A dear friend is a master of the needle arts. She can crochet, knit, sew, tat, embroider, and otherwise conjure up endless astounding creations with the magic of her fingers. It’s a joy and a treat to watch her at work, but you won’t catch me dead trying to emulate her.
My parents gave me a Singer sewing machine sometime in the mid-1980s as a Christmas gift. It’s been a faithful machine all these years, and I've used it a lot (yes, really; there are times I do need to sew), but it kept breaking down and it got to the point where repairs were more expensive than the cost of a new machine.
Younger Daughter (who doesn’t share my hatred of the needle) needed a machine for her own projects, so after years of procrastination, I purchased a Singer 2259, billed as geared for “beginning” sewers. I was pleased to find it was far more affordable than anticipated.
But Younger Daughter had been the one using it. Me? I avoided it like the plague. However, faced with the desire to hem the new curtains I recently hung across the pantry, it was time to figure the thing out. I flirted with just hemming the curtains by hand, but knew that was a cop-out. I had to face the new machine.
Ug. Right away I started feeling the old familiar sheer loathing I always associate with sewing.
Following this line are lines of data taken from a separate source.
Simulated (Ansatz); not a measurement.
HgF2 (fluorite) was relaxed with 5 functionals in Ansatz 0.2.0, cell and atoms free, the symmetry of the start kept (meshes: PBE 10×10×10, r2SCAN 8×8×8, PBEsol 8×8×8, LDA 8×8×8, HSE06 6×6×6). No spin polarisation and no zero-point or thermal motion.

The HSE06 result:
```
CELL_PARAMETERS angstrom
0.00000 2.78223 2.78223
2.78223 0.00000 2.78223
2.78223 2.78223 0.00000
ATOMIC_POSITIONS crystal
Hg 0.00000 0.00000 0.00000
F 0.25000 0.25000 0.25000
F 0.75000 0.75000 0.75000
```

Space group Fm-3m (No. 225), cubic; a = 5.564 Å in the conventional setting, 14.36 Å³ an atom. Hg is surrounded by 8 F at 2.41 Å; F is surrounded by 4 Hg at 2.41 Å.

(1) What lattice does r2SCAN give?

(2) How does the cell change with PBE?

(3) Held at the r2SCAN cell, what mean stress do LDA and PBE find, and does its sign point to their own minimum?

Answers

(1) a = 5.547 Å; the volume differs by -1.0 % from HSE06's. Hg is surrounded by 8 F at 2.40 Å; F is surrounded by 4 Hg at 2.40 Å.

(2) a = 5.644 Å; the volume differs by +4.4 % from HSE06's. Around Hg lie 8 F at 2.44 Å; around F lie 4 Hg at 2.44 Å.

First I needed to wind the bobbin. I’d misplaced the user’s manual, so I found one online.
But figuring out how to do the simplest thing on this new machine had me wanting to pull out my hair in frustration. I could literally feel a weight like a band around my chest, of loathing for all things connected to the needle arts. Arrrggghhh, how can anyone do this for pleasure?
I watched a YouTube tutorial on getting started with this machine.
But I was having trouble keeping the spool on the spool pin and dealing with the spool cap and trying to get the bobbin in the holder (which, let the record show, bears no resemblance to the instruction manual) and keeping the thread from tangling and … and … and …
For heaven's sake, this machine is for beginners! It's supposed to be simple! What on earth is wrong with me?
I fiddled and fussed and snapped threads and did things wrong and grew more and more angry with myself. “There’s a blog post in here somewhere,” I told Don through gritted teeth. (He had wisely retreated to another room during my moments of blasphemy.)
After endless delays and setbacks – admittedly, most of them mental – I got the two seams sewn.
Then I hung the curtains, gave my face a good scrub (which works to scrub my brain as well), and felt much better.
My mother can sew a pair of slacks or a skirt in less than an hour. It took me two hours of fussing to sew two straight seams. I – HATE – sewing. I passionately admire those who are skilled seamstresses, but you'll never find me among their ranks.
I should make it clear there's nothing wrong with the sewing machine. There's something wrong with me. Lord forgive my temper.